Answering the complaint, the defendant set up defenses which, as later supplemented, are to the effect that three of them, namely, Ruperto Tayao, Gavino Magno and Gregorio Mangulabnan, together with their co-defendants in the former case, have been in possession either by themselves or through their predessors in interest, of the land in question as homesteaders since 1914; that the said land being public land, they engaged the services of Atty. Teofilo de Jesus, plaintiffs’ predecessor in interest, for the said attorney to secure a free patent for them on condition that his services would be paid with a portion of the products of the land, but that the said attorney, instead of complying with his trust, declared the land in his name for taxation purposes, had it also surveyed in his name, and instead of claiming the land for his clients in the Cadastral Case, he filed a claim in his own name, all this without the knowledge of the defendants, who discovered the same only recently; that defendants were planters in good faith; that they had not been legally dispossessed of the land by virtue of an alias writ of execution obtained by plaintiff; that they have been in continuos possession of the land in the belief that they have the right to do so as homesteaders and, also to harvest the same as such; that there was already a pending case (referring to Civil Case No. 1637) between the same plaintiffs and the three abovenamed defendants, the rest of their co-defendants, aside from their co- defendants in that former case," "being only paid workers and/or harvesters (manggagapas) of the defendants in Civil Case No. 1637 so that this case is but a duplication of said Civil Case No. 1637, and therefore, should be dismissed." In a supplemental pleading later filed, defendants also set up the defense that the Court of First Instance had no jurisdiction over the case.

At defendants’ instance, a hearing was held on the affirmative defenses. After said hearing, the court below sustained defendants and dismissed the complaint on the grounds that there is pending another action involving the same subject matter and issue and that it lacks jurisdiction to take cognizance of the case because it is in effect one for forcible entry within the exclusive jurisdiction of the Justice of the Peace Court. From that order, the plaintiffs appealed directly to this Court.
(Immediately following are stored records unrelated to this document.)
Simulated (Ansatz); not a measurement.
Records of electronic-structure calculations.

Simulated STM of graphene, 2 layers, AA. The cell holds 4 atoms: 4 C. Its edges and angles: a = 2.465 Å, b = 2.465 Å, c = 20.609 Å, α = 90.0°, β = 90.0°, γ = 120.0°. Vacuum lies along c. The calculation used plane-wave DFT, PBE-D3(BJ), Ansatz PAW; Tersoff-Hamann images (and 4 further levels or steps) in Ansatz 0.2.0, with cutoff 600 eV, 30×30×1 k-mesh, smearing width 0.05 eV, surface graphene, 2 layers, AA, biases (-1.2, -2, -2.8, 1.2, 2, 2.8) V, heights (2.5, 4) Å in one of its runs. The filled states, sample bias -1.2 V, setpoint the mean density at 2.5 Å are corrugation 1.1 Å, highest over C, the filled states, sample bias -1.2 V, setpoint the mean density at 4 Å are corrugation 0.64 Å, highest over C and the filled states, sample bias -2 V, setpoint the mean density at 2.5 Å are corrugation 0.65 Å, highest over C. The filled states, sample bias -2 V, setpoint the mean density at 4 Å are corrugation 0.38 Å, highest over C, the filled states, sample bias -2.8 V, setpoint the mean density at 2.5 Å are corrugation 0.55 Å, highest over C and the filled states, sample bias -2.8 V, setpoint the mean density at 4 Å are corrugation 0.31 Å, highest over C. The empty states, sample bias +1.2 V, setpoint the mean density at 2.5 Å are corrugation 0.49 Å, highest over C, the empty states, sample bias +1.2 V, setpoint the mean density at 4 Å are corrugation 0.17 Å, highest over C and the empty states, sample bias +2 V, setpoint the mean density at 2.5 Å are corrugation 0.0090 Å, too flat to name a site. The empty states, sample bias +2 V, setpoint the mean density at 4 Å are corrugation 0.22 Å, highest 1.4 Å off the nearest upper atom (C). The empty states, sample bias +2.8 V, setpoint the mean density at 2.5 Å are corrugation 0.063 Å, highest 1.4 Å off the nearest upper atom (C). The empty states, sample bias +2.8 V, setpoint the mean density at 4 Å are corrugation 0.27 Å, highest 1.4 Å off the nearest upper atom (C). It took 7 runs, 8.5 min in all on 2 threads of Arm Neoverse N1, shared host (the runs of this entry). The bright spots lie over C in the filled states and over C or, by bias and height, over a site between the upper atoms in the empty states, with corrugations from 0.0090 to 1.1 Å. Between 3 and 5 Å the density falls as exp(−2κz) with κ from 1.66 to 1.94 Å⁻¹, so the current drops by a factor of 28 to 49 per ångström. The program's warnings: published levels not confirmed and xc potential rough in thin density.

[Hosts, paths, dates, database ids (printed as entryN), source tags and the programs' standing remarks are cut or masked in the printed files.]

The appeal is without merit.

Plaintiffs’ complaint in the present case is predicated on the allegations that defendants, after re-entering the land in question, cultivated and planted the same in bad faith, thereby forfeiting in plaintiff’s favor whatever they may have planted. These allegations, it will be observed, are the same allegations plaintiffs have made in their motion for contempt, which is still pending hearing, and in their motion of November 11, 1955 both in the forcible entry case (Civil Case No. 1637). The two cases involve the same parcel of land and, apparently, the same plantings, the acts complained of in the present action being alleged to have been committed in July, August, and September, 1955, or before plaintiffs filed their incidental motions in the forcible entry case. To allow, therefore, the present complaint to be prosecuted as a separate and independent action would only encourage, instead of avoid, a multiplicity of suits. As ruled by the court in the forcible entry case when it acted upon plaintiffs’ motion of November 11, 1955, the questions of the alleged re-entry and bad faith on the part of defendants are to be decided in the contempt proceeding. Obviously, the decision therein will necessarily dispose of the issues in the present complaint and conclude the controversy between the parties.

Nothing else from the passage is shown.